Periodic internal communication, although important in a start-up company, becomes even more important once a company begins to grow. To learn more about the challenges associated with growth, read my blog entitled Beyond Being a Start-Up.
“Align your managers: Research points to your middle managers as key to the success of any initiative or organizational goal. Getting managers to walk the floors is the most effective way to engage and gain trust. Be it a change in policy or a crisis scenario, it is important for leaders to be present to address concerns. In reality everyone is a leader and your employees must see their immediate supervisors as leaders. However, you must set expectations on what they can approach you with and what they must deal with up front themselves. Every level of the organization needs to add value to the information you are sharing. Hold managers accountable for the communication they do or don’t do.”
Once again this is seldom a problem during the start-up phase of a company. Once a company gets so large that you require name tags at corporate functions, alignment is probably something you should have already addressed.

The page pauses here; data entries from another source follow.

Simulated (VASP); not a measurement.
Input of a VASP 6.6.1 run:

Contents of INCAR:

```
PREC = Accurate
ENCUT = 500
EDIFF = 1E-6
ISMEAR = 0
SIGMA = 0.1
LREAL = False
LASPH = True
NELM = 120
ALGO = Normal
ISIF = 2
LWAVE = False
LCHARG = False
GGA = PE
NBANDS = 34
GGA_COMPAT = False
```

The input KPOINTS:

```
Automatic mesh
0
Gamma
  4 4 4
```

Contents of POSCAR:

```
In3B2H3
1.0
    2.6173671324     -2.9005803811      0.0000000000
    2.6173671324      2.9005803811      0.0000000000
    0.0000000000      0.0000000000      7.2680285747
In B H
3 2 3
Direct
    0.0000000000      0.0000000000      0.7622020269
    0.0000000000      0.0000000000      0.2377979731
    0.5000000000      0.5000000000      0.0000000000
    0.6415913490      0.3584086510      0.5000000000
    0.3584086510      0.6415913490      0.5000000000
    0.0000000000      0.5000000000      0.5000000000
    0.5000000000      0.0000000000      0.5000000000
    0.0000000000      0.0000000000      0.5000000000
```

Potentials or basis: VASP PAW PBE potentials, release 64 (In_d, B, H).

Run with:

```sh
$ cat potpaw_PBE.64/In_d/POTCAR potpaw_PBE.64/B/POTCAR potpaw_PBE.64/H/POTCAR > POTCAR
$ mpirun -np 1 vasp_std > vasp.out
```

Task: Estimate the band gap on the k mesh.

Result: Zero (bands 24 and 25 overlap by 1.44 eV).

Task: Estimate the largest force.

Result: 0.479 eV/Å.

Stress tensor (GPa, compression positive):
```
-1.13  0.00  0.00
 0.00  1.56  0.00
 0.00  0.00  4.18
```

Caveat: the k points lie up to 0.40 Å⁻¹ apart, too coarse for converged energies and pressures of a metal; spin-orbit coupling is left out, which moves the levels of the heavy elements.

“Check in on your organization’s health periodically: While the annual engagement survey will give you a sense of how the morale of your organization is, it helps to keep a regular tab via direct feedback mechanisms and by face to face connections.”
It also helps to have a trusted advisor who can help gauge the company’s health. Often leaders are isolated from the truth because people worry that their jobs will be at risk if they raise problems they see. If you can’t get straight and honest answers from your employees, your value as a leader is greatly diminished.
“Solve problems directly: Your employees expect to see you taking action on bottlenecks or concerns that impact their lives daily. Hosting a page with all the feedback and the actions you are taking goes a long way in building transparency and trust. Acknowledge if there is a gap, show intent and talk of the risk of failure. Then address the issue with your honest opinion. Discuss the pros and cons of the issue, air the solution and seek an amicable resolution.”
Being a “hands-on” leader is seldom a challenge for an early stage entrepreneur. It becomes a much greater challenge as the business grows. In the blog mentioned above, I discuss the fact that entrepreneurs often find it wise to turn day-to-day operations over to a professional management team once the company gains traction and begins growing. If that happens, it is the leader of the professional management team who needs to be seen as the problem solver. This could create culture shock among plank owner (i.e., original) employees since they are accustomed to the founder being the problem solver. As an entrepreneur, you need to help make the transition go smoothly by empowering the new management team at every opportunity.
“Tap experts and personalities: Do you have personalities within your organization who are experts and respected? Leverage their support as communication champions and change agents. Work through these personalities to reinforce messages and empower them with information they can use.”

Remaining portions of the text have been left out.